My 2013-2015 dreams class and interpretation group in Boulder were based on Jungian dream analysis and opened up a whole new dimension of reality and self-awareness for me. Those crazy dreams actually provide clues to what is happening in daily life and what is active in the subconscious mind, if one can just figure out the symbolism.
Carl Jung studied the unconscious and how it interacts with the conscious, especially by communicating through images, symbols, and metaphors. Jung worked assiduously to take a SCIENTIFIC approach to his studies exploring the unconscious, to achieve credibility for his groundbreaking expansion of psychology. I am writing two more posts, while I work on this one; the next will describe some key Jungian concepts that help me figure out the different aspects of my psyche and how they act up and interact. Later, I’ll post some of what I have discovered about my psyche so far.

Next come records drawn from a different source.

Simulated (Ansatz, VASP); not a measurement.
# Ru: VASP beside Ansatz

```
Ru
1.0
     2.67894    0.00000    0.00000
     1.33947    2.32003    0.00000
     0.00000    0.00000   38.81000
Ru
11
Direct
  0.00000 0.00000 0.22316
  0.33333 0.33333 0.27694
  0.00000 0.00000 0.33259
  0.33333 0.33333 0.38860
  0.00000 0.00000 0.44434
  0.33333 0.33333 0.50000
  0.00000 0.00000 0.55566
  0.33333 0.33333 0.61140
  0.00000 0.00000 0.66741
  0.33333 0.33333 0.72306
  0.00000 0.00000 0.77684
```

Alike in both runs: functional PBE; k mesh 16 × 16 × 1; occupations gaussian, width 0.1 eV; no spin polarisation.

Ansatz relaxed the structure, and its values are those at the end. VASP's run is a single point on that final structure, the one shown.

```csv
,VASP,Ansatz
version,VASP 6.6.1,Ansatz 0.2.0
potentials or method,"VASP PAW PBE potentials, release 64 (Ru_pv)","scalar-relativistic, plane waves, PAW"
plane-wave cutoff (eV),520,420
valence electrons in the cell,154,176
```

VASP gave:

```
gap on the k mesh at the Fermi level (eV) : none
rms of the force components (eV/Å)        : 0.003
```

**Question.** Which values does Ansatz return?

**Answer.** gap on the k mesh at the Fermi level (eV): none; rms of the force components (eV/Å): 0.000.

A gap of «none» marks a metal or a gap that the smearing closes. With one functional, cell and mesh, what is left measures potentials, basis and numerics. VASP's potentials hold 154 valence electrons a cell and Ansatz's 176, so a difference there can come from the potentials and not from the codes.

While in Boulder, I started reading and taking notes on Jung’s own writings on dreams that had been compiled into the book Dreams, published in 1974. Talk about heavy going—awesome but formidable! I only got through the first half. (Someday I’ll finish it!) He was a prolific researcher and writer during his long, illustrious career. Fortunately, there are many brilliant psychologists who have devoted their professional lives to studying Jung’s writings and distilling them down into more comprehensible form. However, Jung was so far out on the leading edge of psychology that people are STILL figuring out new depths of meaning in his work and clarifying it for the rest of us.
Soon after I returned home to Alaska, I met up with two teachers I knew at an art exhibit. They told me about a group they helped form, the C. G. Jung Society of Northern Alaska, and I was thrilled to learn about this local chapter. Two years later, it’s hard to remember my nervousness about first meeting many strangers. Now this group is a top priority, full of friends equally fascinated by dreams and personal growth, an unexpected gift in Fairbanks.
I’ve been part of the Jung book-study group, in the first year reading Jung’s Map of the Soul, by Murray Stein, 1998 & 2015, and Pocket Jung, by Daryl Sharp, 2016, during the second year. Reading how Jungian scholars describe what Jung determined is a vast improvement over reading Jung’s own ponderous writings! Last summer, I read Jung the Mystic, by Gary Lachman, 2010, a biography that better suits my personal interest in Jung’s work, focusing on the overtly spiritual ramifications of his studies, which Jung himself and our group tend to downplay, emphasizing academic credibility.
Besides dream interpretation, I’ve been even more drawn to Jung’s studies of personal growth issues, his process of “individuation.” I’m trying to identify which parts of my personality are actually my inherent nature and which are social conditioning built up like layers of an onion during my life—all of which I should re-examine and then choose which to purge. Many self-help and
spiritual books try to make the ego sound like an enemy to kill. Jung’s approach justifies the ego’s usefulness in carrying out the wiser advice that bubbles up from the unconscious as we tap into it. He aims to tame the ego, not kill it. That sounds less traumatic to me.
Jung provides respected validation for all the spiritual and self-help authors’ claims that the best way to improve the world is by improving one’s own self—modeling how to become more conscious and compassionate.